The record, and its accompanying documentary, began life as a project spearheaded by Paul McCartney to return to the band’s roots as a live rock ‘n’ roll group, with no overdubs or other studio enhancements. But the Beatles pretty much disintegrated during the sessions – George Harrison even walked out at one point – and Phil Spector was brought in to clean up the mess after the band’s usual producer, George Martin, bowed out and engineer Glyn Johns couldn’t figure out what to do with the hours of tapes.
Spector added strings and choirs to sweeten the music’s sound, and his often heavy-handed approach to the songs is a major reason there’s never been a general consensus regarding Let It Be.
For the album’s 50th anniversary, UCR discussed the record, how it’s rated in the Beatles’ catalog, the best and worst songs and Spector’s involvement, including his decision to leave off John Lennon‘s “Don’t Let Me Down” from the LP.
Is Let it Be overrated, underrated or properly rated?
Michael Gallucci: I think it’s occasionally underrated by some fans – mostly because Phil Spector’s post-production work can be tough to get through at times. But the heart of the album is the songs, and many of them are great. And honestly, some of Spector’s decisions don’t bother me so much, like trimming “Dig It” to less than a minute and adding strings to “The Long and Winding Road,” which practically begs for them. Still, did he need so many?

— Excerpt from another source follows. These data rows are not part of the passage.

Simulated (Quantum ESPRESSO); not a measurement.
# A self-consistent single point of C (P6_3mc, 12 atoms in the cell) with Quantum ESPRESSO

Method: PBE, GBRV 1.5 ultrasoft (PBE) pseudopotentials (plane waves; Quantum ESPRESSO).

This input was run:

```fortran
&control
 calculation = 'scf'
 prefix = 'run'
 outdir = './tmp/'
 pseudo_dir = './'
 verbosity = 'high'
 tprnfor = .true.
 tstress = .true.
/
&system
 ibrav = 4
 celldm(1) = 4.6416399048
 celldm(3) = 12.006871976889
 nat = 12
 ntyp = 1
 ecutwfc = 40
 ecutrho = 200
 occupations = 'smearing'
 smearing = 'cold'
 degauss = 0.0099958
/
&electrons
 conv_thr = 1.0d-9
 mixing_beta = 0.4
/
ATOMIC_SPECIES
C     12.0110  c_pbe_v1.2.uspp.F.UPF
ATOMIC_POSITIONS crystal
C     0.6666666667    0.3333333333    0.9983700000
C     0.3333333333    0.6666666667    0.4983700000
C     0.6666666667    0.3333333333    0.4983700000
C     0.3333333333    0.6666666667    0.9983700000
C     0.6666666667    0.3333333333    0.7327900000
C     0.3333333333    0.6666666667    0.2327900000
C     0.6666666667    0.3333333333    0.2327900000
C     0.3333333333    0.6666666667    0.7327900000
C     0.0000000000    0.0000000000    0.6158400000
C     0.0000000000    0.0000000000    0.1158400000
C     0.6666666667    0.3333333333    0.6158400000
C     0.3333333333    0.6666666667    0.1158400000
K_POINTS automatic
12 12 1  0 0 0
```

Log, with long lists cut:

Nick DeRiso: This has always been a touchstone album for me, if only because I believe that great groups are better understood by exploring their stumbles rather than listening once more to obvious successes. The Beatles were being forced to deal with a very grown-up situation for the first time in years: No faking it with psychedelic effects, no more relegating the others to a backing band. They couldn’t get un-tracked at first, and this album was initially shelved. Our listening experience was unfairly, and forever, colored by that. The truth is, however, that Let It Be is actually better than it’s usually given credit for – and could have been better still if Phil Spector hadn’t draped parts of it in a gauzy cloak of strings and chorus-choir schlock.
Dave Lifton: I rate it in the mid-to-lower range, and most of my friends feel the same way, so I’d say it’s properly rated. Its high points are amazing, but it’s pretty clear that McCartney is the only one whose heart is in the project, which makes sense given that it was his idea. Lennon is inconsistent; Harrison’s contributions are nice but slight – “I Me Mine” needed Spector to duplicate 51 seconds to even make it to 2:26. Plus, he was starting to save his best material for All Things Must Pass. Ringo Starr is his usual steady and tasteful, but doesn’t do much to stand out – though that could probably be because there was so much mid-tempo material.
Corey Irwin: Underrated, but only slightly. Whenever people talk about the album, they almost always bring up the circumstances surrounding it – infighting within the band, Phil Spector, its status as the final album that wasn’t really “final.” All of those factors get in the way of the song themselves, which were actually really good. “Get Back,” “The Long and Winding Road” and “Across the Universe” would be career highlights for any other band, while the album’s title track is obviously timeless. In our own ranking of Beatles albums, Let It Be came in at No. 9. I’d personally put it at No. 6.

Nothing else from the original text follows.